We need:
- Python 2.7
- Virtualenv (pip install virtualenv && virtuale envMyEnv && source envMyEnv/bin/activate)
- MrJob (pip install mrjob)
- Download MovieData DB (100K) http://grouplens.org/datasets/movielens/
- Put the unzip folder into src-movies folder
Check -> https://github.com/alexcomu/big-data-basics to read a simple introduction on MapReduce and Hadoop.
Check the example under the folder: src/01-understanding-mapreduce/...
Count occurrences of rating value from movie DB.
Calculate For each Age the Avarage of friends. Data (csv) Structure:
ID, Name, Age, Number of Friends
How to Run:
$ python src/01-understanding-mapreduce/02_avarage_friends.py CSV-SOURCE.csv > result.txt
Check for each location the minimum or maximum temperature.
Src file:
03_temperature.csv
How to Run:
$ python src/01-understanding-mapreduce/03_temperature_extreme.py CSV-SOURCE.csv > result.txt
Calculate the word frequency from a book source.
How to Run:
$ python src/01-understanding-mapreduce/04_word_frequency.py CSV-SOURCE.csv > result.txt
Calculate word frequency and then order the list by frequency using 2 MapReduce Jobs in series.

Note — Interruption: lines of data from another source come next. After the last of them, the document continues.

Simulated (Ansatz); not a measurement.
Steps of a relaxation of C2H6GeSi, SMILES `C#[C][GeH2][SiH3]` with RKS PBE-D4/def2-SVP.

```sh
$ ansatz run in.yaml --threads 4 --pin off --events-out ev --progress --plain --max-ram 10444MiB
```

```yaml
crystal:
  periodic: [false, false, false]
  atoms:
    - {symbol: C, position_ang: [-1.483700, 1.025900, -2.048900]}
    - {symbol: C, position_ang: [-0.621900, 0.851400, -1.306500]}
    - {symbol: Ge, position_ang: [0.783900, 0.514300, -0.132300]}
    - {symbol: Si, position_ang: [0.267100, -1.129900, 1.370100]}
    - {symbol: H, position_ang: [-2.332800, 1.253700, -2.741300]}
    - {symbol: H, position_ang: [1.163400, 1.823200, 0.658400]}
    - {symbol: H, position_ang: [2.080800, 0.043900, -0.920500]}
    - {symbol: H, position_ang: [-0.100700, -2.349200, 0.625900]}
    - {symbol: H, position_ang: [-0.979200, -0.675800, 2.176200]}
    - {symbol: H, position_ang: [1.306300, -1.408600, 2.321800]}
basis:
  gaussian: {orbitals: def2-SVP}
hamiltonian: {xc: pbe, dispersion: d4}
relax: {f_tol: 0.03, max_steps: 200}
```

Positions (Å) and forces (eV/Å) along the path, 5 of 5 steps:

The Input of the second job will be the output of the first one, so the second Map function will sort the result of the first reducer by occurrences and the second Reducer will only print the result.
How to Run:
$ python src/01-understanding-mapreduce/04_word_frequency_orderBy_frequency.py CSV-SOURCE.csv > result.txt
For each customer from an input file (05_customer_order.csv) extract how much he spent.
How to Run:
$ python src/01-understanding-mapreduce/05_total_spend_by_customer.py CSV-SOURCE.csv > result.txt
Is like embedding reducer part into mapping function to have more efficient processes. Check the example "06_combiner_example1.py"! Is quite useful on elastic map reduce to do some reduction for improvements
Count occurrences of each movie rating from movie DB and find the most rated movie.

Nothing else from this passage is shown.